When you can be honest about the things that make you feel most fulfilled in a relationship, it helps the other person see you and love you for who you really are. If you know that you are someone who loves to flirt and send sexy messages, and you know that those things have no effect on your commitment to your partner, you can discuss that and see if there is a way to have that part of you expressed in the open. If you can find ways to agree to have these behaviors integrated into the relationship, you can eliminate the sneaky, deceitful elements that are often interpreted as cheating.
There might be some trial and error.
Agreeing to something now doesn’t mean that you have to adhere to it forever. Over time, monogamy can transform into something more “monogamish,” a term coined by Dan Savage to indicate arrangements where the relationship isn’t exactly open, but isn’t fully monogamous. Or perhaps there are things that one person agreed to that just don’t feel right when they are actually done. Perhaps allowing sexting with other people actually causes more friction in the relationship than expected. Go back to the drawing board and make your edits together.
Also, having relationship agreements doesn’t mean that your relationship will be immune to infidelity. Cheating can happen no matter how much you communicate and plan, but it’s important that you have some shared understanding of what the terms of the relationship are so that you can hopefully bounce back quicker if a transgression occurs. Being able to sit down over the list of shared items that you agreed to is a good starting place to understand what isn’t working and hopefully will give some guidance on how to revise.

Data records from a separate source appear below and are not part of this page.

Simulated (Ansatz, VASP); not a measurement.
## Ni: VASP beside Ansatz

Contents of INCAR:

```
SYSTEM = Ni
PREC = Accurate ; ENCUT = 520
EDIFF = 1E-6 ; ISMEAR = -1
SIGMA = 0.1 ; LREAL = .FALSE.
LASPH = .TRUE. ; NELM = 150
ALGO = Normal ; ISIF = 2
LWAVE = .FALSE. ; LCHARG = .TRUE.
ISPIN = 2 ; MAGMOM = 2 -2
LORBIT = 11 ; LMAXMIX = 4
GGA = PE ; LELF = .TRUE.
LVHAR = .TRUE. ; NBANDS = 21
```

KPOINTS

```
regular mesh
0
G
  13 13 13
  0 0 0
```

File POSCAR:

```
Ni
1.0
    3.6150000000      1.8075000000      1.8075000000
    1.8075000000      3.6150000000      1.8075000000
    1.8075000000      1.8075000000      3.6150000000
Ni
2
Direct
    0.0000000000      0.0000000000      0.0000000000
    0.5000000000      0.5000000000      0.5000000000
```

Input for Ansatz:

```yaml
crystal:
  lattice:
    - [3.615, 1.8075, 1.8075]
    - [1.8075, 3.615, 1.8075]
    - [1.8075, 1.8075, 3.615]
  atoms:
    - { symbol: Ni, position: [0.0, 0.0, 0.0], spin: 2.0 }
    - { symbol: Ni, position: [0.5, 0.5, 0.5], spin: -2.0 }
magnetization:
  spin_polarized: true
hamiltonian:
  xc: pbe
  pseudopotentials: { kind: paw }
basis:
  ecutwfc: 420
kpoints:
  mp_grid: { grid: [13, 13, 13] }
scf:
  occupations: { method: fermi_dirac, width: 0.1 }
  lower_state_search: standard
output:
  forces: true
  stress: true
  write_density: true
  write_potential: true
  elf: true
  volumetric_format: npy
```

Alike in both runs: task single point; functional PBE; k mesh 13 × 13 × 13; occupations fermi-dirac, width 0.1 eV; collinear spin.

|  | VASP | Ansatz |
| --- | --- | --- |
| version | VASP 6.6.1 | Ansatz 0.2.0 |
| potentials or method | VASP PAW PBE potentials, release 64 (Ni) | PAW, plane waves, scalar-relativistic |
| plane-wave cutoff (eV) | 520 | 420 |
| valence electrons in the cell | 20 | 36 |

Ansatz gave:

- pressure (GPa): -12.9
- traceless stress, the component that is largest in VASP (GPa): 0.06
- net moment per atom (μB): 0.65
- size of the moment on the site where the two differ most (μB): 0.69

Relationship agreements have been a tool used by non-monogamous couples to help cut back on some of the misunderstandings that can arise from having multiple partners. I think this approach could be incredibly useful for monogamous couples that want to deepen their understanding of each other's sexual and emotional needs. The first step (which might also be the hardest) is communication. Monogamy is assumed for so many of us that we hardly ever stop to consider what it means in our relationship until something happens and we feel betrayed. Brainstorming a list of things that will create a safe experience of fidelity within the relationship could help to avoid those “oh shit” moments as well as deepen your bond as a couple.